Four Parenting Styles, and How They Affect Kids
What does it mean to be authoritarian, permissive, or authoritative? In the 1960s, developmental psychologist Diana Baumrind identified these three styles of parents, based on the level of warmth and level of structure (or “demandingness”) they provide to their children. Later, Eleanor Maccoby and John Martin added a fourth category: uninvolved or neglectful parenting, to describe parents who are low in both warmth and demandingness.
The following is a brief description of each parenting style, followed by a few questions to help you reflect on your own role as a parent.
Neglectful Parenting (low warmth; low structure and “demandingness”)
Neglectful or uninvolved parents are not warm and responsive to their children, and they do not offer much guidance or structure. This may be because they feel indifferent towards their kids, or it may be because they are overwhelmed by other factors in their lives. In either case, they are unable to adequately address the needs of their children.
Authoritarian (low warmth; high structure and “demandingness”)
Authoritarian parents provide strict rules and a structured environment for their children.
They are more focused on compliance and enforcing the rules than on their kids’ social-emotional needs. When they discipline their kids for undesirable behavior, Authoritarian parents are unlikely to explain their reasons or listen to their child’s point of view.
Permissive (high warmth; low structure and “demandingness”)
In contrast to Authoritarian parents, Permissive parents are very warm and responsive to their children but reluctant to set limits and enforce rules. Permissive parents may act more like their child’s peer or friend, rather than an authority figure, and they tend to avoid conflict as much as possible.
Authoritative (high warmth; high structure and “demandingness”)
Authoritative parents combine warmth and limit-setting. They have clear guidelines for their children. At the same time, they empathize with their kids’ feelings, and are willing to listen to their point of view. When they discipline their children, the goal is to guide them to understand the consequences of their behavior.
Authoritative parents are more likely to offer advice and support than the other parenting styles. It’s clear who’s in charge, and it’s also clear that the parents care about their kids. Compared to the other three parenting styles, children of authoritative parents tend to be the best adjusted and most successful.
A note about the research: Diana Baumrind’s study focused on middle class white families. Over the past few decades, there have been several additional studies focusing on different nationalities and ethnicities. This research shows that authoritative parenting styles tend to be the most beneficial for all kids, allowing for some cultural differences in the ways parents and children interact with one another. (The main difference is whether kids have a voice in family decision making.) The common denominator is that the parents don’t just punish their children for misbehavior, they explain the consequences of that behavior and how it affects others.

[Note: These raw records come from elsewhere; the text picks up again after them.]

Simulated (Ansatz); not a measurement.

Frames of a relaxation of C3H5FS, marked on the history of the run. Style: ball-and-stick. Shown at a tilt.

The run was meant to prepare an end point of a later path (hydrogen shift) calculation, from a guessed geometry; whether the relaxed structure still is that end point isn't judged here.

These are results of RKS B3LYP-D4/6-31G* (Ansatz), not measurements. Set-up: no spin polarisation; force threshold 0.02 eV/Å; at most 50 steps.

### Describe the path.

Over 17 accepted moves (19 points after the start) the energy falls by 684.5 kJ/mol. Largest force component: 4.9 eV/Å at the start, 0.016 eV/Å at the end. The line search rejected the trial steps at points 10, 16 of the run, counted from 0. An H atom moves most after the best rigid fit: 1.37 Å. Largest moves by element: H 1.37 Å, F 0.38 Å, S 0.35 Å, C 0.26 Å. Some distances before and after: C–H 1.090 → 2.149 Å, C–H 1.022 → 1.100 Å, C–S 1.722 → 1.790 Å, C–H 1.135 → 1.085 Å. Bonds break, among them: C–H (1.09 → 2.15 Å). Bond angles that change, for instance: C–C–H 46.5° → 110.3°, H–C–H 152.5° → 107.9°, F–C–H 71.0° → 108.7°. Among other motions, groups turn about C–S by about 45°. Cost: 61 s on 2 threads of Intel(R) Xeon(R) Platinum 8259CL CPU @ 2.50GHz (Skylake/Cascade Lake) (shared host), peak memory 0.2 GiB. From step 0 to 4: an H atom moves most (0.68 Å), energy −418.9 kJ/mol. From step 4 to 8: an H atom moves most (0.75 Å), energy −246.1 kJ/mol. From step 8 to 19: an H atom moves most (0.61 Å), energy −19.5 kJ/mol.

Like most parents, you probably don’t fall squarely into one category all the time. There may be situations where you lean more towards a permissive, authoritarian, or authoritative style, and other times when you lean more towards a different style.
The following questions will help you become more conscious of your parenting role and whether you’d like to take on a different role with your kids.
- What type of parenting style was I raised with? Do I have a similar or different style from my own parents?
- Which type of parenting style do I feel most/least comfortable with? Why?
- Which type of parenting style do I use most often? Why?
- Would I like to make any changes to my parenting style? How could I start to do this?